With a seemingly endless amount of streaming options—not only the titles at our disposal, but services themselves–each week we highlight the noteworthy titles that have recently hit platforms. Check out this week’s selections below and an archive of past round-ups here.
Diana Kennedy: Nothing Fancy (Elizabeth Carroll)
If certain reality shows and Netflix series focused on cooking don’t exactly give a strong sense of the person behind the culinary prowess, a new documentary satisfies that aspect. Diana Kennedy, the U.K.-born, Mexico-based chef, is an expert in the cooking culture of where she has made her life, and this new documentary captures her irascible spirit. With a genuine desire to know the people around her and the ingredients that go into their meals, the 97-year-old also freely speakers her mind, to say the least. From berating people at her cooking class to responding, “I know, god damn it” when some exclaims she’s a legend, this is a mightily entertaining character study. – Jordan R.
Where to Stream: Virtual Cinemas
Joan of Arc (Bruno Dumont)
Where Jeannette had effectively represented a stylistic and tonal departure from old Dumont, Joan of Arc is a detour to familiar, more somber moods. Part of this owes to the simple fact that for the martyr-to-be, now in her late teenage years, things have taken a dramatic turn. Opening in the year of the Lord 1428, Joan of Arc finds its eponymous heroine at the helm of the French army, besieging English-occupied Paris. It’s a war neither church elders nor the high military echelons seem all too optimistic about, and Joan of Arc’s first act follows the then-17-year-old struggling to rally a patriarchy behind her vision. Acts two and three chronicle the price she paid when, having kicked the English out of France and helped reinstate the monarchy of King Charles VII, said patriarchy eventually punished her act of defiance. It’s a neatly divided triptych: Joan at war with the English; Joan at war with the church elders who declare her a heretical; Joan’s last prison days ahead of her death at the stake. – Leonardo G. (full review)

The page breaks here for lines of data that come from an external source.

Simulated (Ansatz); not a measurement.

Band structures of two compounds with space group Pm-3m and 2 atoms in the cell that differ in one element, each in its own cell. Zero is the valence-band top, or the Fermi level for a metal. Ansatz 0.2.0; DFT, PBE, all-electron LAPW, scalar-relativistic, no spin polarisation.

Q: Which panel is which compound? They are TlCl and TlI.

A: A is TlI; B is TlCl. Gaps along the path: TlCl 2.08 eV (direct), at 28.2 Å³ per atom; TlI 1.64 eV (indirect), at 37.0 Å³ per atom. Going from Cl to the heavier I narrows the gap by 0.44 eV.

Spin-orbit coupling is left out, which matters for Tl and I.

Where to Stream: Film at Lincoln Center’s Virtual Cinema
In a sea of online streaming services, MUBI’s stake in the field has been its carousel of films. 30 movies are available on any given day, all of which are part of a rotating selection. One leaves the library as another takes its place, giving you a constant conveyer belt of options that, even upon completing, guarantees something new by the next day. Now, they’ve expanded their offerings with the addition of a full library. But if you’re like me and are into a strong gimmick, fear not: the rotating shelf mechanic is still there. – Matt C. (read more)
The Painter and the Thief (Benjamin Ree)
Human connections are almost always random. Even in school when meeting new friends for the first time, the reasons that sparked our gravitation towards one another aren’t always clearly defined. Maybe one union was the result of common interests, but perhaps another was born from an indescribable feeling. Sometimes our best friends or romantic partners end up being the people we used to intentionally avoid. It therefore only takes a moment removed from our inherent preconceptions, prejudices, and jealousies to open up a world we would have otherwise ignored. One conversation can spark another. One topic can bleed into a shared memory or overlapping ambition. Suddenly that stranger becomes your confidant and you forget there was ever a time in your life when they weren’t by your side. That’s what happened with painter Barbora Kysilkova and Karl-Bertil Nordland—the man who stole two of her canvases from a Norway gallery. – Jared M. (full review)
Where to Stream: Hulu
Public Enemies (Michael Mann)
Having established himself as a master of the seedy crime underworld, director Michael Mann once again delivered another prime example of the genre with Public Enemies. This is not the standard biopic, but rather a deeply focused examination of Dillinger’s life during the golden era of crime and the events and people who defined him. It is a fascinating excerpt from the mobster’s infamous journey as Mann allows the story to play out with romantic grandeur, bringing realism and intensity to the screen with incredible digital camerawork. – Jack G.
Where to Stream: Netflix
The Raft (Marcus Lindeen)
Marcus Lindeen’s documentary The Raft boasts such a compelling story that it could have easily coasted on its trove of archival materials. In 1973, Mexican anthropologist Santiago Genovés enlisted ten individuals (five men, six women) to sail across the Atlantic Ocean on a small raft, the Acali, in order to study interpersonal behavior and human beings’ relationship with violence. Lindeen had access to eight hours of 16mm footage shot aboard the Acali as well as Genovés’ personal diary. It’s not difficult to imagine a version of The Raft that simply recounts this underreported blip in social history through Genovés’ data. The literal story captivates on its eccentricity alone. – Vikram M. (full review)
Take Me Somewhere Nice (Ena Sendijarević)
Ena Sendijarević’s gorgeous debut feature Take Me Somewhere Nice is a tale of fractured identities, a Bildungsroman that zeroes in on a teenage girl traversing two irreconcilable worlds, each demanding her undivided allegiance, none close enough to be called home. – Leonardo G. (full review)
The Trip to Greece (Michael Winterbottom)
When embarking on their first trip, Steve Coogan, Rob Brydon, and Michael Winterbottom weren’t aware their journeys would extend for the next decade, but from the first few scenes of their tour through northern England, the stage was set for what we’ve come to cherish from these outings. There will be slightly fictionalized barbing, an array of impressions besting the most popular YouTube comedians, gorgeous locales, delicious food, and some slight drama to give the semblance of a narrative arc. For their final adventure, The Trip to Greece, they stay the course with this tried and true formula, making for a satisfying finale while still leaving room for contemplation. – Jordan R. (full review)
Also New to Streaming
The Criterion Channel
MUBI (free for 30 days)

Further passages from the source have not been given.